(7 years, 1 month ago)
Commons ChamberI commend my hon. Friend the Member for Bethnal Green and Bow (Rushanara Ali), who is no longer in her place, for enabling us as parliamentarians to bear witness to this atrocity and to hear extremely powerful speeches from Members on both sides of the House; but sadly, speeches are not enough.
Anyone who heard the testimony a few days ago of the mum whose young daughter’s hand slipped out of hers in the raging sea as they tried to reach the sanctuary of Bangladesh on a boat that was barely seaworthy, or who heard the young son who carried his skeletal, disabled mum, barely alive, talk about how he watched the soldiers burn his village—he is unsure where the rest of his family have ended up—or who heard about the three children and their mum who were trampled to death by wild elephants as they slept, having been forced to build their temporary shelter on elephant walkways owing to the unprecedented numbers of refugees huddled in the forested hills of Balukhali, cannot fail to be heartbroken.
These are people—people like all of us in this Chamber. They are women and children, exhausted, injured and traumatised after walking for days. More than half of all new arrivals are children, and one in 10 is a breastfeeding mother. They are human beings who deserve to live in peace. We cannot stand by; we must call it out. The scale of suffering is unimaginable. Over half a million people are in urgent need of humanitarian assistance. They are destitute, scared and hungry. But the Myanmar Government refuse to accept what the world knows to be true: we are witnessing ethnic cleansing. Farah Kabir from ActionAid has said:
“'In nearly 15 years of working on humanitarian disasters I’ve never seen a crisis on this scale. The scale of need is far outweighing the response.”
If anyone saw the recent posting on Twitter of a drone flying over the refugee camp in Bangladesh, they would have seen that the conditions for those who do manage to escape are barely fit for animals, let alone human beings.

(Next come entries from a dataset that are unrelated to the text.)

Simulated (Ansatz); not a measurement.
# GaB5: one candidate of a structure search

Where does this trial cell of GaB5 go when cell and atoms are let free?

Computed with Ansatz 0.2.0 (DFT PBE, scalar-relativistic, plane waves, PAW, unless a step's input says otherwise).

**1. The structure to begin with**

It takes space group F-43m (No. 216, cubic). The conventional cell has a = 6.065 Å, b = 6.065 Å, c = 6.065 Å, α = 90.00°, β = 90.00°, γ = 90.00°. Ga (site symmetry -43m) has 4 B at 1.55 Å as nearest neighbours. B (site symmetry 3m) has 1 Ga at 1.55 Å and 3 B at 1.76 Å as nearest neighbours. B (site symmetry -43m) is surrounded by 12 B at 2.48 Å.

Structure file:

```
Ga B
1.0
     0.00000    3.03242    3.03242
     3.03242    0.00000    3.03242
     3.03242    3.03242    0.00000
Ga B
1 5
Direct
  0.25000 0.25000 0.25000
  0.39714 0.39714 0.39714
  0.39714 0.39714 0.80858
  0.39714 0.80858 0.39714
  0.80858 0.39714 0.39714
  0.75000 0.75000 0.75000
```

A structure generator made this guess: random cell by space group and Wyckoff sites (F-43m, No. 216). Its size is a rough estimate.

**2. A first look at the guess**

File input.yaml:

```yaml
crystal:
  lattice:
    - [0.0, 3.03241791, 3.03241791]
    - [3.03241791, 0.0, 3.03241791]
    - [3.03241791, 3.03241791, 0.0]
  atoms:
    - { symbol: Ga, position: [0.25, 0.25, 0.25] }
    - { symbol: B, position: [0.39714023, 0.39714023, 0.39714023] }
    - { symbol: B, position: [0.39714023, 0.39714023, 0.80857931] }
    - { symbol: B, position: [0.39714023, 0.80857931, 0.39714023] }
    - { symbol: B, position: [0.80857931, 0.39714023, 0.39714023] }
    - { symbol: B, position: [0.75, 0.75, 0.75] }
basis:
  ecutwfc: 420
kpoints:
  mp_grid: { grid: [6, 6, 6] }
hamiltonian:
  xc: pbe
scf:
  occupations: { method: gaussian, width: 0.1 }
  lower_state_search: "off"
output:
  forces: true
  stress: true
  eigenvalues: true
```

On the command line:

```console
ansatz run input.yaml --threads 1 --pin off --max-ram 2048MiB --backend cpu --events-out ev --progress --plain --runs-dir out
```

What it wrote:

Yet it seems as though the world is holding the coat of the oppressor, standing by, wincing when it is all too much, but doing nothing to protect the victims. We need political will. We need to pressure the EU to support a UN-mandated global arms embargo. Yesterday, EU representatives met to discuss the crisis and issued a joint statement suspending invitations to military leaders, reviewing defence co-operation with Myanmar in the light of the disproportionate use of force against the Rohingya minority—
I will keep going. The EU had also placed an embargo on weapons and equipment. That is all good, but it is not enough. We need to ban new investment in and business relationships with military-owned companies and members of the military and their families. We need to reinstate the annual General Assembly resolution on human rights in Myanmar. The international community, including the European Union, has failed the Rohingya, and hundreds of thousands of people, many of them children, have paid the price. To do nothing is unacceptable. To speak without taking action is unacceptable. It is time to have courage to do the right thing. The Rohingya are counting on us because we are all they have got.